Graphs from Prometheus use the query_range endpoint, and there's a non-trivial amount of confusion that it's more magic than it actually is.

The query range endpoint isn't magic, in fact it is quite dumb. There's a query, a start time, an end time, and a step.

The provided query is evaluated at the start time, as if using the query endpoint. Then it's evaluated at the start time plus one step. Then the start time plus two steps, and so on stopping before the evaluation time would be after the end time. The results from all the evaluations are combined into time series, so if say samples for series A were present in the 1st and 3rd evaluations then both those samples would be returned in the same time series.

That's it. The query range endpoint is just syntactic sugar on top of the query endpoint*. Functions like rate don't know whether they're being called as part of a range query, nor do they know what the step is. topk is across each step, not the entire graph.

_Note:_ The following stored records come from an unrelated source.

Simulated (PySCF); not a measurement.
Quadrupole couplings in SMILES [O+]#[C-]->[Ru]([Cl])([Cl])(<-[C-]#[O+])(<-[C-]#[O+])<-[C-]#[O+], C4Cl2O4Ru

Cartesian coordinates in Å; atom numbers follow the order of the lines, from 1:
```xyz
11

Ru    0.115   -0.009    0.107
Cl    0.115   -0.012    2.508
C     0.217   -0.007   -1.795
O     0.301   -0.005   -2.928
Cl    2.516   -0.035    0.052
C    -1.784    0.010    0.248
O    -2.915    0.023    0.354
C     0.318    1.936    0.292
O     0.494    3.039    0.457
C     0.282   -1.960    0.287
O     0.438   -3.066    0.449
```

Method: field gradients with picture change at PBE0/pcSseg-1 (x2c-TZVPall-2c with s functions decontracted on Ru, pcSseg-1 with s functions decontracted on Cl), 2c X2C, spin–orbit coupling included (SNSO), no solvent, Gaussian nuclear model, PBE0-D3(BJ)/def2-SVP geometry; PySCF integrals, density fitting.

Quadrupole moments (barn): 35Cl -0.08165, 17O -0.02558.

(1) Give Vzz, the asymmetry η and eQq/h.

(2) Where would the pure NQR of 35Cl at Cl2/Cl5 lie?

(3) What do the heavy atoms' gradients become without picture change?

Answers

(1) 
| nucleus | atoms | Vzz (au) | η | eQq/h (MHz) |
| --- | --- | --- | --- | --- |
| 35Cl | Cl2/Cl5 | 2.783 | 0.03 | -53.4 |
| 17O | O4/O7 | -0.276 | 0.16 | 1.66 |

One consequence of this is that you must take a little care when choosing the range for functions like rate or avg_over_time, as if it's smaller then the step then you'll undersample and skip over some data. If using Grafana, you can use $__interval to choose an appropriate value such as rate(a_metric_total[$__interval]).

 

* This was the case until Prometheus 2.3.0, where I made significant performance improvements to PromQL. Query is now a special case of query range, however conceptually and semantically it's all still the same.